Buttigieg, Struggling With Black Voters, Releases Plan to Address Racial Inequities

WASHINGTON — Pete Buttigieg, whose presidential campaign is struggling to appeal to African-American voters even as it gains more support from Democratic donors, on Thursday released a plan to “dismantle racist structures and systems” in the federal government.

Mr. Buttigieg’s announcement comes after weeks of scrutiny of his record on racial justice as mayor of South Bend, Ind., where a white police officer shot and killed a black man last month.

The episode turned into a severe test of his leadership, spawning protests among South Bend’s black residents and raising questions about his handling of policing issues in the city. Mr. Buttigieg suspended his campaign for several days to return and meet with members of the black community.

Mr. Buttigieg has offered a frank acknowledgment of his shortcomings in this area, saying during last month’s debate that he has not done a sufficient job recruiting police officers of color during his seven years as mayor.

“I couldn’t get it done,” he said.

Without increasing his standing among black voters, Mr. Buttigieg faces a difficult path to the White House. He entered the campaign largely unknown among black voters, many of whom received their first introduction to him through news about the South Bend shooting.

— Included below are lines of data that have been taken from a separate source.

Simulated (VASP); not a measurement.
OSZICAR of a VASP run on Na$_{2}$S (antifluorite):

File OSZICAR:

Christine Pelosi, a Democratic National Committee member from California who is the daughter of Speaker Nancy Pelosi, said Mr. Buttigieg has “personally evolved on the issue of race” but has yet to prove to the party’s base that he has an instinctive feel for racial issues.

“It is one thing to get credit for evolution and change but it is quite another to be there viscerally,” Ms. Pelosi said.

The policy proposal Mr. Buttigieg unveiled Thursday appeared to be a way to position himself at the forefront of efforts to reduce longstanding inequities in federal and state criminal justice systems.

The plan includes health, education and voting-rights reforms. But it is particularly focused on addressing discrimination in policing and criminal justice.

His goals include many of the major changes sought by liberal criminal justice reform groups, and in some cases conservative groups as well.

They include eliminating federal incarceration for drug possession and reducing sentences for other drug offenses; legalizing marijuana at the federal level; limiting solitary confinement; and abolishing the death penalty and mandatory minimum sentencing.

Mr. Buttigieg also called for the establishment of several measures specifically addressing policing: tightening the legal standard for police officers to use deadly force; creating a federal database of officers fired from police departments; and persuading states to disclose more data on use of force, line-of-duty deaths, traffic stops and officer misconduct.

Derek Cohen, the director of Right on Crime, a leader in conservative efforts to reform the criminal justice system, estimated that 20 percent of Mr. Buttigieg’s proposals were within the purview of the federal government. The rest are squarely within the authority of state and local officials, he said.

The overwhelming majority of the more than two million inmates in the United States are not in federal custody, but in state and local prisons and jails.

Mr. Buttigieg’s plan includes “some things that show a flicker of brilliance, and other things that seem like chasing down a rabbit hole,” Mr. Cohen said.

He added that, mathematically, one of Mr. Buttigieg’s stated goals — reducing the number of prisoners by 50 percent — would require freeing many violent offenders.

Yet Miriam Krinsky, a former federal prosecutor who is now executive director of Fair and Just Prosecution, a national network of reform-minded local prosecutors, said many of the proposals could help undo damage the federal government had done by setting a draconian tone for states on criminal justice policies.

“There is a lot that leaders can do at the federal level to roll back decades of tough-on-crime rhetoric and thinking,” Ms. Krinsky said.

“This frame is the right one, and there is a lot a president can do by using the bully pulpit to advance reforms,” she said, though she added that the plan could still do more “to penalize and incentivize states that don’t follow suit.”